Turnpike Lands were a group of land tracts granted by the United States Congress to the state of Ohio in 1827 along the path of a proposed road in the northwest corner of the state.

With the Treaty of Greenville in 1795 the Indian Nations ceded southern and eastern Ohio to white settlement. The Treaty of Fort Industry in 1805 moved the boundary westward to a line 120 miles (190 km) west of Pennsylvania, which coincided with the western boundary of the Firelands of the Connecticut Western Reserve. In 1807, the Treaty of Detroit called for the cession of lands northwest of the Maumee River, in Ohio, and mostly in the Michigan Territory. The area between the Maumee River and the 1805 boundary remained Indian Lands, and thus, the United States could not legally build a road connecting settlements in Ohio and the Michigan Territory. This area was also swampy, and would require much engineering effort and funds to cross with a road.

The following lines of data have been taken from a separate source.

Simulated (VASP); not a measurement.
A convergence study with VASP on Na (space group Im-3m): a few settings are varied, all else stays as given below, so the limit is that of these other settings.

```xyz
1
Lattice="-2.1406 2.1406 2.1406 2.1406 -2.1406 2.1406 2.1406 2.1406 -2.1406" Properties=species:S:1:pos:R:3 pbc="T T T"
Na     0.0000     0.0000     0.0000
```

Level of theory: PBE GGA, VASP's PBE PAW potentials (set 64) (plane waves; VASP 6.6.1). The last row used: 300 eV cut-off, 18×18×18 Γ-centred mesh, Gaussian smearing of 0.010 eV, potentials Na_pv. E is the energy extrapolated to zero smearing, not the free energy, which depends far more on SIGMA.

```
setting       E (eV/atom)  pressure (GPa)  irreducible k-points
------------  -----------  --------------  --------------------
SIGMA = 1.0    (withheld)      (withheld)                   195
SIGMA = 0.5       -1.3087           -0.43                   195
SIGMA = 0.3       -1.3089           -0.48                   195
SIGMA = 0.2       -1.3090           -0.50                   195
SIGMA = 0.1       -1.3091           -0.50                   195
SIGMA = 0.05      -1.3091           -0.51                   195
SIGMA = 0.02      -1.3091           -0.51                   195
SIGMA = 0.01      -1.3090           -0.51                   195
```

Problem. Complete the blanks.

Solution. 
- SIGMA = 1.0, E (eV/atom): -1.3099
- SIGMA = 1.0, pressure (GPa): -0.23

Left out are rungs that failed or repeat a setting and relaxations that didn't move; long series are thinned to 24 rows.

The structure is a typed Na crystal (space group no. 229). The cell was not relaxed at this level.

On November 25, 1808, at Brownstown in Michigan Territory, the United States and five nations of Indians signed the Treaty of Brownstown. Article II of the treaty called for the Indian Nations to cede to the United States “…also a tract of land, for a road only, of one hundred twenty feet in weadth, to run southwardly from what is called Lower Sandusky, to the boundary line established by the Treaty of Greenville, with the privilege of taking at all times, such timber and other materials, from the adjacent lands as may be necessary for making and keeping in repair the said road, with the bridges that may be required along the same.”

Lower Sandusky is now called Fremont, Ohio and the boundary line of the Greenville Treaty lies in southern Marion County.